'Yellowstone' Star Kevin Costner Denies Hiding Millions In Secret Swiss Bank Account
Kevin Costner says allegations he hid millions in a secret Swiss bank account are absurd, and he went to court to fight the claim.
According to court documents obtained by The Blast, Costner is demanding the lawsuit filed by a man named Bradley Birkenfeld be dismissed.
Birkenfeld, a famous whistleblower who helped recover billions of taxpayer dollars, claims he had his tell-all-book derailed by Kevin Costner and billionaire Leonard Lauder when they threatened legal action over his mention that they each held secret bank accounts worth millions of dollars.
Costner blasts Birkenfeld calling him a “convicted felon who admitted conspiring to defraud the US government out of taxes on hundreds of millions of dollars, who admitted smuggling diamonds into the country in a toothpaste tube, and who served time in federal prison.”
The actor says Birkenfeld now lives overseas and travels the world giving speeches on tax fraud.
He claims, “In an apparent gambit to raise his own profile and continue to seek his “fifteen minutes of fame,” Birkenfeld has repeatedly spread outrageous malicious lies claiming that Defendant Kevin M. Costner supposedly hid millions of dollars in a secret UBS Swiss bank account to evade US taxes. Birkenfeld has done so despite the fact that Mr. Costner never had any UBS Swiss account or any offshore accounts whatsoever”
Costner says it is not even necessary to “delve into the provably false allegation” against him, but is demanding the case simply be thrown out for being filed in the wrong state.
Earlier this year, Birkenfeld sued the actor and billionaire Leonard Lauder in federal court. In his suit, Birkenfeld claims he wrote a book in 2016 called "Lucifer's Banker," about his work in the banking industry and his role as "a world-renowned whistleblower."
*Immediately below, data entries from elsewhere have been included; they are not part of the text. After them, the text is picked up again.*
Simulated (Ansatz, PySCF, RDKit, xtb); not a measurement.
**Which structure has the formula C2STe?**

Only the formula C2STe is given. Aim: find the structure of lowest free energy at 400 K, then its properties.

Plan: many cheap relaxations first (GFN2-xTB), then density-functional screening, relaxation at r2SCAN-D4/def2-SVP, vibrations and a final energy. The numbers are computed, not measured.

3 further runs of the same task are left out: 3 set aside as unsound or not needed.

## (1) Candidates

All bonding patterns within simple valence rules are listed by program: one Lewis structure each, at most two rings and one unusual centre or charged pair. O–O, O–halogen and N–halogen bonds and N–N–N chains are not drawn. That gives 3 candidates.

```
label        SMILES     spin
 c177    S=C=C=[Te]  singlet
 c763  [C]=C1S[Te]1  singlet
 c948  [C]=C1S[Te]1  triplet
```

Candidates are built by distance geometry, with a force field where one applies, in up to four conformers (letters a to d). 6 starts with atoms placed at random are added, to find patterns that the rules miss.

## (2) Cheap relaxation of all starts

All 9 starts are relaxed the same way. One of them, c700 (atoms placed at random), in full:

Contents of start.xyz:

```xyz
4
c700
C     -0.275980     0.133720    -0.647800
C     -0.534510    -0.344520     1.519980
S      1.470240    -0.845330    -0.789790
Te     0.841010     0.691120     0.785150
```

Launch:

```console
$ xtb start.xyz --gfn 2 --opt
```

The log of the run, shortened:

Birkenfeld claims he "voluntarily disclosed to multiple United States law enforcement authorities and the U.S. Senate Permanent Subcommittee on Investigations (“PSI”) the existence of 19,000 Americans with secret, offshore, undeclared, numbered bank accounts at UBS, Switzerland, an offshore mecca for billionaires, to evade United States income taxes, capital gains taxes, estate taxes, or otherwise engage in illegal conduct."
He says his work with the government helped recover "more than $20 billion from American taxpayers in back taxes, fines, and penalties."
When Birkenfeld submitted the manuscript for his book, it identified Lauder and his mother — THE Josephine Esther “Estée” Lauder — "as owners of secret, offshore, undeclared bank accounts at UBS, Switzerland."
The original manuscript also contained reference that Kevin Costner "had a $20 million account in the Private Banking Unit [of UBS]."
Birkenfeld also claims he also gave testimony under oath about the account to the U.S. Department of Justice, IRS, SEC, and the PSI."
But in September 2016, just before the book was to be published, Birkenfeld claims lawyers for Lauder and Costner separately sent letters to his publisher threatening legal action "unless references to them as owners of secret, offshore, undeclared, numbered accounts at UBS, Switzerland in Lucifer’s Banker were censored."
He claims Costner's letter "falsely asserted" that the star "never had an account with UBS...[M]y client never had any account with UBS and has never had any offshore bank account."
Lauder's letter, Birkenfeld claims, said the accounts complied with United States and Swiss law and "falsely insinuated that Defendant LAUDER and his mother Estée Lauder never owned a secret, offshore, undeclared numbered account at UBS, Switzerland."
References to both Costner and Lauder were eventually removed from the book, which Birkenfeld claims "substantially diminished the newsworthiness and global sales" of the book.
He also claims the demands delayed publication, caused his publisher to destroy tens of thousands of previously printed books, required him to hire an additional attorney to vet the book, damaged his reputation, and forced him to increase his literary insurance to $3 million.
Birkenfeld is suing seeking damages in excess of $75,000.